UC San Diego

The Generalized Nash Equilibrium Problem (GNEP) is a kind of game to find strategies for a group of players such that each player’s objective function is optimized, given other players’ strategies. If all the objective and constraining functions involved are polynomials, we call the problem a Generalized Nash Equilibrium Problem of Polynomials (GNEPP). When the constraining functions of each player are independent of other player’s strategies, the GNEP is called a (standard) Nash Equilibrium Problem (NEP). The GNEP is said to be convex if each player’s optimization is a convex optimization problem, given other players’ strategies.

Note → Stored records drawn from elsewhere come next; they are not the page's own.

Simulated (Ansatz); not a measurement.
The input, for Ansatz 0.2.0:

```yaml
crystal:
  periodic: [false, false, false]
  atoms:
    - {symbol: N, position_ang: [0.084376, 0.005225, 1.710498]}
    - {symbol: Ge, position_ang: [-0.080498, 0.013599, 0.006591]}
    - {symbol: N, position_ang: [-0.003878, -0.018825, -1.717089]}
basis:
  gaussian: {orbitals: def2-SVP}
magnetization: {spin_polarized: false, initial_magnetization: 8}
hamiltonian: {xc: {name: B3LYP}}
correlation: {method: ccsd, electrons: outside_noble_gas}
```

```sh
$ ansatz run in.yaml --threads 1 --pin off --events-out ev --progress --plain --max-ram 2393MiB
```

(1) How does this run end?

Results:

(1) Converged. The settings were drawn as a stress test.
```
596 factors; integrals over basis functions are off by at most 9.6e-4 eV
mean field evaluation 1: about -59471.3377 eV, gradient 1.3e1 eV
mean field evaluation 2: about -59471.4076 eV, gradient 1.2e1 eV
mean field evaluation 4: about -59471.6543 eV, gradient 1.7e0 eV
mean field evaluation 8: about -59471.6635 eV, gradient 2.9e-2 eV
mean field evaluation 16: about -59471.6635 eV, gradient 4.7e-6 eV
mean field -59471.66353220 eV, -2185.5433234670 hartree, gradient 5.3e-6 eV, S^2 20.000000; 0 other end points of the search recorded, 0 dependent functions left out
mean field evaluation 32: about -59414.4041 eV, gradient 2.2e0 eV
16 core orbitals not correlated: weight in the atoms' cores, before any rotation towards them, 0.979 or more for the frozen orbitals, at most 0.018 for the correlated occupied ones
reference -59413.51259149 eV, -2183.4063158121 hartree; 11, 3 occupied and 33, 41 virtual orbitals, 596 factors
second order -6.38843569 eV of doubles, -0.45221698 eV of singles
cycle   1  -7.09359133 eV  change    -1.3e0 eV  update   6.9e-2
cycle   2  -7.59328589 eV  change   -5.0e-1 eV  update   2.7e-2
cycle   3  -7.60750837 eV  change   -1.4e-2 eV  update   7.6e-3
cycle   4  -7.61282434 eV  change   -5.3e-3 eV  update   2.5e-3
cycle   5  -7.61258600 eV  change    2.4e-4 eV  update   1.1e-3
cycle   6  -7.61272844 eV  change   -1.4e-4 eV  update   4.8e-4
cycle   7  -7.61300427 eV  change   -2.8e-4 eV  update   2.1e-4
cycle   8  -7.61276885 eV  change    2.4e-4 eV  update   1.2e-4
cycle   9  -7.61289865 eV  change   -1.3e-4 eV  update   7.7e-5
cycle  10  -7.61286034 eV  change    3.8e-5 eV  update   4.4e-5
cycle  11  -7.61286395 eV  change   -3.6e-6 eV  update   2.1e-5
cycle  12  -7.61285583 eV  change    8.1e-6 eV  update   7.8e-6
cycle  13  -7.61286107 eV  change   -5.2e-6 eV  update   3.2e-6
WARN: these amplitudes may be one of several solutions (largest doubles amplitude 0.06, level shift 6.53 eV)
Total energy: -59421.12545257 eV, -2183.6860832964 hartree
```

For nonconvex Nash equilibrium problems that are given by polynomial functions, we formulate efficient polynomial optimization problems for computing Nash equilibria. We show that under generic assumptions, the method can find one or even all Nash equilibria if they exist, or detect the nonexistence of Nash equilibria. For convex GNEPPs, we introduce rational and parametric expressions for Lagrange multipliers to formulate polynomial optimization for computing Generalized Nash Equilibria (GNEs). We prove that under some specific assumptions, the method can find a GNE if there exists one, or detect the nonexistence of GNEs. Numerical experiments are presented to show the efficiency of the methods. The Moment-SOS hierarchy of semidefinite relaxations is used to solve the polynomial optimization.

Moreover, we study the Gauss-Seidel method for solving the nonconvex GNEPPs. We give a certificate for a class of GNEPPs such that the Gauss-Seidel method is guaranteed to converge, and the numerical experiments show that the Gauss-Seidel method can solve many GNEPPs efficiently.